ABOUT

I am an interdisciplinary environmental humanities researcher and literary scholar specialising in modernist and contemporary poetry, ecocriticism, and the intersections between environmental humanities, philosophy of language, and religious thought. My work examines how literary and cultural forms respond to ecological crisis, uncertainty, and ungraspability, with particular attention to the limits of language, representation, and human-centred ways of knowing, and how these shape ethical orientations toward human–non-human relations.
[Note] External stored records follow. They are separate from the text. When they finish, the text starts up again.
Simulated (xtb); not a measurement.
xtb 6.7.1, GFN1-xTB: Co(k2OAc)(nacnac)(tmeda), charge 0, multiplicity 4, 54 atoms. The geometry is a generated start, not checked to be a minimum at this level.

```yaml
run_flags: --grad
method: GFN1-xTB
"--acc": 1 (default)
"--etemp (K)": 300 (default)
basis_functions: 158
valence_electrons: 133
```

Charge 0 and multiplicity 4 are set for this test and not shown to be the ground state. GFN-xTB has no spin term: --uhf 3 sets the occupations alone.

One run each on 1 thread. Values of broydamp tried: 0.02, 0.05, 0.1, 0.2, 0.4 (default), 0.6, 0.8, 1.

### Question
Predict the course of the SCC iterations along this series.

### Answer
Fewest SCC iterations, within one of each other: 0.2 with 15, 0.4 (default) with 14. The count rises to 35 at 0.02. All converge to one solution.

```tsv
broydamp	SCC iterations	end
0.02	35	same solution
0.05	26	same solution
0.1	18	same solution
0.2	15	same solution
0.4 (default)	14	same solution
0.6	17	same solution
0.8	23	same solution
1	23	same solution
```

I work primarily on modernist and contemporary writing in English, focusing on American poetry, while also engaging Portuguese-language literature and translation, particularly from Brazil, within a broader transnational framework of poetic form, ecology, and linguistic experimentation. My research brings literary analysis into dialogue with ecocritical theory and mystical traditions such as Zen Buddhism, Christian negative theology, and Taoism. Across my work, I am interested in how poetry engages vulnerability and relationality not only through presence and materiality, but also through silence, negation, and formal restraint, and how such engagements reconfigure relationships between human and more-than-human realities.

Research Trajectory

My doctoral research at the University of Surrey formed the basis of my first monograph, The Zen of Ecopoetics: Cosmological Imaginations in Modernist American Poetry (Routledge, 2023), shortlisted for the 2025 ASLE–UKI Book Prize. The book examines how poets including William Carlos Williams, Marianne Moore, Wallace Stevens, and E. E. Cummings draw on Zen Buddhism and related East Asian philosophical traditions to rethink relations between self, language, and the more-than-human world. Challenging accounts of modernist poetry that privilege secular rationalism, the study shows how materialist and spiritual concerns coexist within poetic form, reframing environmental thinking as both an ontological and an ethical practice.

Conceptually, my research emerges from sustained engagement with new materialist and posthumanist ecocriticism. While these approaches have been central to decentring the human and foregrounding ecological relationality, my more recent work responds to what I see as their relative under-attention to absence, negation, and the limits of language. In contexts marked by ecological, historical, and existential pressure, affirmative models of material presence can struggle to account for forms of vulnerability that resist articulation, particularly in the context of ecological crises and unevenly distributed forms of human and non-human precarity.

Current Research

My current research examines how modernist and contemporary American poetry engages ecological crisis through absence, silence, and negation. Bringing ecocriticism into dialogue with philosophy of language and mystical traditions such as Christian negative theology, Zen Buddhism, and Taoism, the project explores how poetic form registers ecological uncertainty and the limits of human knowledge while cultivating more attentive and ethically responsive relationships to the more-than-human.

Collaboration and Public Engagement

Alongside my monograph work, I am actively involved in collaborative and interdisciplinary research cultures. I am currently co-editing a special issue of Forum for Modern Language Studies on silence and its religious roots in modernist literature, and I have contributed to collaborative research projects in environmental humanities through postdoctoral appointments at the School of Advanced Study, University of London and Lancaster University, including qualitative and collaborative research on multispecies relations, environmental practices, and cultural narratives across diverse ecological contexts.

I am committed to public-facing scholarship and editorial work that brings literary research into dialogue with wider cultural, ethical, and environmental questions, including through curated publications, exhibitions, workshops, and interdisciplinary events.